And it's not just the dollar slipping below 8:1 against the RMB.
"If you asked me two years ago when [the] yuan could become fully convertible, I would have said it would be in [the] remote future - in 15 or 20 years. But today if you ask the same question again, I'll say this could happen well within 10 years, or even likely three years later," said Lee, who is known as the "godfather" of Hong Kong's financial sector.
Wu Zhong, The People’s Forex Liberation Army, Asia Times May 16, 2006
To me, the backstory of Chinese currency reform has been memories of the Asian financial crisis of 1999. China escaped unscathed because its currency was not freely convertible and therefore not vulnerable to revaluation, manipulation, or speculative attack.
Now, Wu Zhong’s story indicates a different imperative at work today: the Chinese government is finding the burden of being the virtually exclusive holder and manager of China’s vast foreign exchange reserves excessively onerous.
The result is an opening toward de-regulatation and decentralization--and covertibility, perhaps in a limited sense.
The new slogan is Forex for the People!
Individuals and entities will be permitted to hold foreign exchange reserves and invest them both in domestic markets and overseas.
For “qualified investors”, it’s already begun. Again from Asia Times:
With the approval of the State Council, the National Social Security Fund became the first qualified institutional investor to put money into overseas stock markets, with the Hong Kong market its top priority. The news drove Hong Kong's Hang Seng Index to its highest levels since the former British colony reverted to Chinese rule in 1997. This year, up to $6 billion is expected to flow out of China into overseas securities markets, which is likely to increase to up to $10 billion.
I see two drivers for the program:
First, in a Chinese world of consistently favorable trade balances, compulsory purchase of forex pours RMB into the local economy and stokes inflationary pressures. China can move to a more pro-active and rational macro-economic policy if it doesn’t have to buy every dollar that comes into the country.
Second, the Chinese government feels it already holds enough US dollars and US government debt. Maybe millions of Chinese forex holders will still keep their money in dollars and buy US Treasuries, but maybe they won’t. It’s not the Chinese government’s headache anymore.
It will probably turn out to be a headache for Chinese investors. I am anticipating a tsunami of money, followed by a tidal wave of fraud, and then an avalanche of losses.
It may be a bigger headache for us.
The implication for the US government, of course, is that it can’t rely as much as it did in the past on providing the primary, preferred destination for the overtaxed Chinese bureaucrats seeking to offload tens of billions of dollars of new forex reserves every month.

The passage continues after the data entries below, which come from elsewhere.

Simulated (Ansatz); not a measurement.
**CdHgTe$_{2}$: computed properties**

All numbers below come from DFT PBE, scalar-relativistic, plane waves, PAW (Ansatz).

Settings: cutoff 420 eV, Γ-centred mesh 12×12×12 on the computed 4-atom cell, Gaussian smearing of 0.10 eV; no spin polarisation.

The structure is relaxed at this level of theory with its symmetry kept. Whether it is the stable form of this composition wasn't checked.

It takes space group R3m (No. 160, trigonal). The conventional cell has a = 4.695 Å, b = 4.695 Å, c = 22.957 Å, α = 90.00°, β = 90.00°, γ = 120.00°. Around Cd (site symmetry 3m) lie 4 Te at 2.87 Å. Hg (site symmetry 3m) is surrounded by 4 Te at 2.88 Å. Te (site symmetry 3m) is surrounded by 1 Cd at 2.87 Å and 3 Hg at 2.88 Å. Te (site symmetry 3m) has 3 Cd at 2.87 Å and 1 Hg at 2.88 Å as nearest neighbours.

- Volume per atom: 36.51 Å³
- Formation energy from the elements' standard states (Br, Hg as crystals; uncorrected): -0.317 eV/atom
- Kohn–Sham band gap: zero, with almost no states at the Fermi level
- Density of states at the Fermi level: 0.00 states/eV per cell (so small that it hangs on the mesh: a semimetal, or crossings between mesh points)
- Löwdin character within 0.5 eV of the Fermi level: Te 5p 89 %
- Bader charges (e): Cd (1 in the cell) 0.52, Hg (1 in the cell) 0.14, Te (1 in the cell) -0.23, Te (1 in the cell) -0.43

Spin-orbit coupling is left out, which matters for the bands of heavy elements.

Weakening the symbiotic relationship between the US government and the Chinese government may modify the behavior of the US government: we may not feel we are hostage to China’s bankers, and may pursue more aggressive trade policies without worrying that the PRC will stay away from the next US Treasuries auction and plunge our economy into a tailspin.
It’s more likely we’ll miss that simpler world where Chinese bankers, trapped behind a wall of policy, regulation, and currency controls, had no choice but to dump their millions in the lap of the US Treasury.
With the US government notching up deficits of about $300 billion a year for the foreseeable future, it can’t be reassuring to see one of the biggest customers for our debt setting limits on the increase in its exposure.
Now we’ll have to compete with a larger spectrum of higher-yielding investment instruments available to smaller, less risk-averse forex holders, probably causing an increase in our borrowing costs and goosing US inflation as a result.
Whether the free flow of forex and a dynamic international currency market for the RMB symbolizes true convertibility—and China’s final mastery of its fears of currency manipulation—is, for me, still an open question.
The program described in the Asia Times looks to me like liberalized, privatized management of forex reserves accumulated under China’s current account—the trade surplus.
Allowing the price of that forex to fluctuate--and creating the financial markets and instruments to enable speculation in that forex--is a logical corollary. That's convertibility, at least in one sense of the word.
It does not look like China has plans for opening the capital account to speculative inflows. The Chinese government would presumably maintain the financial heft and privileged position needed to guide the value of the RMB against foreign currencies.
Hat tip to Simon World for pointing out the Asia Times piece.
As a true conservative (I hate change) this actually scares me. I was in the 1% of all people who actually likes the Yuan where it is, and not just so I can brag about great and bounteous Sichuan meals for less than $5, but because I think the U.S. benefits from the Yuan being where it is. But they say change is inevitable; I just hope it is for the better.